Great Watchdog Timers For Embedded Systems (2016)

keeda · 2025-02-01T03:14:47 1738379687

His may not be a familiar name 'round these parts, but Jack Ganssle is a legend in the embedded systems industry. And he's very helpful to boot.

Many lifetimes ago, as a freshly baked software engineer, I had a strong interest in Embedded Systems. Juggling interrupts, wrangling registers, counting clock cycles, banging bits, reading sensors, often in raw assembly so as to fit into limited flash memory was my idea of fun.

So much so that I was contemplating doing a Master's degree in that area. However, I couldn't find a US University with a good program for that. I had seen Jack being very active on a few embedded-related forums, and on a lark, I emailed him for advice.

And he responded! He gave me very sound advice, effectively explaining that graduate research in Embedded Systems is quite distinct from the actual low-level work that happens in the industry. This explained why I hadn't found any of the programs appealing. I took his advice gratefully and pursued a different area for my Master's, which shaped the rest of my career. Thanks again, Jack!

I always intended to come back to Embedded Systems at some point, but unfortunately it never worked out. Partially because embedded engineers are criminally underpaid for the complexity of the work they do. As the article hints, writing software that runs reliably in arbitrarily harsh environments on low-cost, cheap, quirky hardware with extremely constrained resources is a different level of challenging.

sephamorr · 2025-02-01T00:52:52 1738371172

I've taken a number of MCUs through radiation testing including testing watchdogs. I've generally found that latchups often take out the watchdogs, even something like the STm32 independent watchdogs, and shouldn't be relied on. External hardware or a different system need to be deputized here.

mofosyne · 2025-02-01T12:29:06 1738412946

Be interesting if there is a rad hard watchdog. Maybe you could end up having standard off the self parts and then use a reliable watchdog to intervene as needed.

Especially if such watchdog has the ability to switch to a secondary or third backup...

edit: Shoutout to wildzzz for pointing out ISL706ARH Active Rad-Hard, 5.0V/3.3V µ-Processor Supervisory Circuits

sephamorr · 2025-02-01T18:55:04 1738436104

Right, having a second chip functioning as a watchdog which doesn't share the same silicon substrate mitigates the latchup. If you can recover before both theoretically could get struck, statistically you'll be okay. For added safety, have an extra one that is not coplanar with the other two so a single heavy ion strike can't pass through all 3 chips.

wildzzz · 2025-02-01T04:01:16 1738382476

Huge shout-out to the ISL706ARH for saving our butt through heavy ion testing.
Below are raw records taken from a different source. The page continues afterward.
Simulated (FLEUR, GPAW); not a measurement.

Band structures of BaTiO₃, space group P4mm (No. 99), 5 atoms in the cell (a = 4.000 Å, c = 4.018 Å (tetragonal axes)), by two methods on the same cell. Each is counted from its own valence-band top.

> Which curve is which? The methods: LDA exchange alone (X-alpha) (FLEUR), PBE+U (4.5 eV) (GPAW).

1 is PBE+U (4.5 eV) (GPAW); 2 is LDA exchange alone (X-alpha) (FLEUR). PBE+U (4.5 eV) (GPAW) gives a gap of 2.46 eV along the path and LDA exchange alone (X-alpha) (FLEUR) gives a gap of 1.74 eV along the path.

vvanders · 2025-02-01T02:58:08 1738378688

WDT patterns are highly underrated, even in pure software there's value in degrading/recovering gracefully vs systems that have to be "perfect" 100% of the time and then force user intervention when they go wrong.

One of my favorite blogs on the topic https://ferd.ca/the-zen-of-erlang.html that does a great job of covering how Erlang approached the topic, lots of learnings that can be applied more broadly.

akoboldfrying · 2025-02-01T01:58:31 1738375111

>Toggle the WDT input too slowly, too fast, or not at all, and a timeout will occur.

Reminds me of an article I read a few years ago about designing systems to detect when (human) train drivers fall asleep at the wheel. Apparently it was an arms race for a long time: Designers kept coming up with increasingly complicated tasks for drivers to complete to signal their conscious state, like tapping buttons with their hands or feet at various time intervals, while drivers, for their part, kept figuring out ways to perform those tasks while actually functionally unconscious...

astrobe_ · 2025-02-01T09:47:25 1738403245

The "dead man's switch" being defeated by sleepwalkers.

You have a similar situation as train drivers when you inadvertently kick the watchdog in an infinite loop. Or when a newbie thinks there's nothing wrong with it kicking it in some long loop.

sho_hn · 2025-02-01T02:26:24 1738376784

And then trains adopted reCAPTCHA.

ZevsVultAveHera · 2025-02-01T14:40:07 1738420807

Is this for real?

petee · 2025-01-31T23:23:21 1738365801

> The 1750's built-in watchdog timer hardware was not used, over the objections of the lead software designer

I wish they delved into this a little deeper; was it because the WDT disables with one op? That does seem quite risky on its own

pjbk · 2025-02-01T06:57:37 1738393057

Unless this was not a Honeywell 1750 but a variant from another vendor (pretty common), the 1750 had only 2 hardware timers with just dedicated interrupts and no true watchdog functionality like a kicking key or handshake. The CPU has a "trigger-go" counter that cannot be disabled that was meant as a monitor for software resets, but not a real watchdog implementation.